Preparing for this trip, seven days and five thousand miles away from home, had been a nightmare. More accurately, I had been a nightmare. The whole process seemed to be comedy of errors right down to the email opened at 11:00 p.m. to check in and get our boarding passes, five hours before we left for the airport, only to find the word in panic inducing bold…NOT BOOKED.

It was the wrong email.

Leaving our home, I inevitably believed I forgot to pack something vital or left another something plugged in or switched on that should most decidedly be unplugged or switched off. I made my husband stop at a shady convenience store at 4:45 a.m. so I could break every rule that I have about public restrooms and be sick.

Since the gods of travel apparently have me marked as public enemy number one, my twelve year old daughter set off  the alarm for an apparent random inspection which required the TSA agent to shout, “There! That’s her mother!” and pull me aside to search me and wipe down every single electronic device in my carry on. (I would have this happen twice more in two different airports on this trip but by the third time I was prepared to just strip down and fly home naked.)

For a bit my anxiety seemed to have fled. Until we sat down at the gate. I became aware of the cold drops of sweat forming on my upper lip and the steady increase of my heart rate. My stomach began to churn as the six of us took our place in line to walk what I had come to view as my own personal Green Mile.

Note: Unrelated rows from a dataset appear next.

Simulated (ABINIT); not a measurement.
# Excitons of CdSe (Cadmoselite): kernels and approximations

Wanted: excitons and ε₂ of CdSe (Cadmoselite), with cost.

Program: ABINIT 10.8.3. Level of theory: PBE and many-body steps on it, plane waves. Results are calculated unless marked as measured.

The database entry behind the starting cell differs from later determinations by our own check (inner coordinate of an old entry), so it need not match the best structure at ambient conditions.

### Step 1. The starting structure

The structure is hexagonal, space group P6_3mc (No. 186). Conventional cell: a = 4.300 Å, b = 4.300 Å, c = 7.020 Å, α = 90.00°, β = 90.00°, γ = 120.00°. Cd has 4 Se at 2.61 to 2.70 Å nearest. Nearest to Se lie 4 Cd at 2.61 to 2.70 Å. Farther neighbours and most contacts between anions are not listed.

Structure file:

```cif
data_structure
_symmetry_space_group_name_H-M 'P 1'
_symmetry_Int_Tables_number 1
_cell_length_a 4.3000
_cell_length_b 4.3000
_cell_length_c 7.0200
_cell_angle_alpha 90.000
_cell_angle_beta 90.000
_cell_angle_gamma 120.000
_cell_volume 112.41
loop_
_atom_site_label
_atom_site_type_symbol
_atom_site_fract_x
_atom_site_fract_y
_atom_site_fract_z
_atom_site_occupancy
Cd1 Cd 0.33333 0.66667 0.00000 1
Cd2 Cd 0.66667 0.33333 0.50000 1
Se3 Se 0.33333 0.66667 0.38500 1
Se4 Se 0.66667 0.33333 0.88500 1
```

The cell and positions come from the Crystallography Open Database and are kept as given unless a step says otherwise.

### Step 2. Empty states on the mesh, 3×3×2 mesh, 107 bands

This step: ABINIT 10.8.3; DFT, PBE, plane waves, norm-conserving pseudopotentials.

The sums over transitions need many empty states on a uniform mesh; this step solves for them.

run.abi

I told my husband to board the plane with the kids and I turned and literally ran for the bathroom. I locked myself in a stall, my entire mind and body involved in the throes of intense and unrelenting panic. I knew without a shred of uncertainty that there was absolutely, positively no way I was getting on that airplane.

Rewind to a few days before when my husband and I were looking up the locations of the activities we wanted to plan. We pulled up Google Earth, the wondrous tool that shows where all the places are. Curious, I wanted to zoom out and see just how far Hawaii actually is from Florida. How, after years of schooling and a fair amount of intelligence, I didn’t realize the Hawaiian Islands are extraordinarily tiny spots of land in a very, very large expanse of the Pacific I will never know.

The thought of being on an airplane with nothing, nothing, nothing but water, water everywhere terrified me.

I had never been to Hawaii and it was on my bucket list. An opportunity arose and we decided to pull the kids out of school, even our college freshman, and make what is usually a getaway for Jeff and me a family vacation. It was a first for all of us and who knew if the chance would come around again? Our kids are still young enough to experience wonder that is simply magical…hell, so am I!

We planned free range horseback riding and a helicopter tour over an active volcano, waterfalls, and other botanical sites. Jeff was taking the older kids zip-lining over some of the waterfalls and a rainforest. We were really looking forward to snorkeling with spinner dolphins in their natural habitat, not a man made site with trained animals. (The unexpected bonus was that it was whale season and while we were underwater we could hear the whales singing and even caught sight of a few breaches from the boat. I’ve never seen anything so breathtaking.)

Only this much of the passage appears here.